All DETS file paths are validated against the provided `base_directory` to prevent path traversal attacks. Paths containing `..` segments or other unsafe patterns that would escape the base directory are rejected with an `InvalidPath` error.

## Process Ownership

ETS tables are owned by the process that calls `open()`, and shelf creates them as `protected`. The website documents this in detail at [Process Ownership](https://shelf.tylerbutler.com/advanced/limitations/#process-ownership) — including the read/write split, `Error(NotOwner)` semantics, and recommended supervision patterns.

In short: reads work from any process; writes and lifecycle calls (`insert`, `delete_*`, `update_counter`, `save`, `reload`, `sync`, `close`) must come from the owner.

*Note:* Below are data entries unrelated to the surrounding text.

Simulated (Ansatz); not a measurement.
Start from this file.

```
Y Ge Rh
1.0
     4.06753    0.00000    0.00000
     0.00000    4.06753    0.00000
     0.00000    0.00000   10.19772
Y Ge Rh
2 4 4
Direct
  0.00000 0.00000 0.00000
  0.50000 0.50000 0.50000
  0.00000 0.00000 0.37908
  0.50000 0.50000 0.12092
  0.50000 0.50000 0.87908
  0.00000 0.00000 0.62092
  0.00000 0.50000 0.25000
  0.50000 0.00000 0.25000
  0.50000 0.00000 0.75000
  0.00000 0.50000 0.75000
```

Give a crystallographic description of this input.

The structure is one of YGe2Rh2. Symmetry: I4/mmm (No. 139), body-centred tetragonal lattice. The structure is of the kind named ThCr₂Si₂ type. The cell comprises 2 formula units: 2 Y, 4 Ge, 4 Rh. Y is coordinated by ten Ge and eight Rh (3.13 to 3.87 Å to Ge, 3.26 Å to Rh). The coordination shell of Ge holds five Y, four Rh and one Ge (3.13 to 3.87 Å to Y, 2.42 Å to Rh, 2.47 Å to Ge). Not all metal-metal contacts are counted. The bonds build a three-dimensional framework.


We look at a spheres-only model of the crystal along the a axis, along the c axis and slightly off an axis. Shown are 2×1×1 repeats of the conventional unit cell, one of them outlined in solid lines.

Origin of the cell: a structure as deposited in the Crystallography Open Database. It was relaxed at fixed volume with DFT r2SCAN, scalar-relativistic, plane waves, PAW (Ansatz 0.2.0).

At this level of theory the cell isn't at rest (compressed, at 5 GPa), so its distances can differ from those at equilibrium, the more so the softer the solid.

If the owning process crashes, the ETS table is deleted and unsaved data is lost. The DETS file is preserved — the next `open()` call reloads it.
- Use WriteThrough mode for data that cannot tolerate loss

### Write Safety

Within the owner process, all shelf operations are individual ETS/DETS calls — there is no built-in transaction support. If you need atomic multi-key updates, coordinate through a single process (e.g., a GenServer).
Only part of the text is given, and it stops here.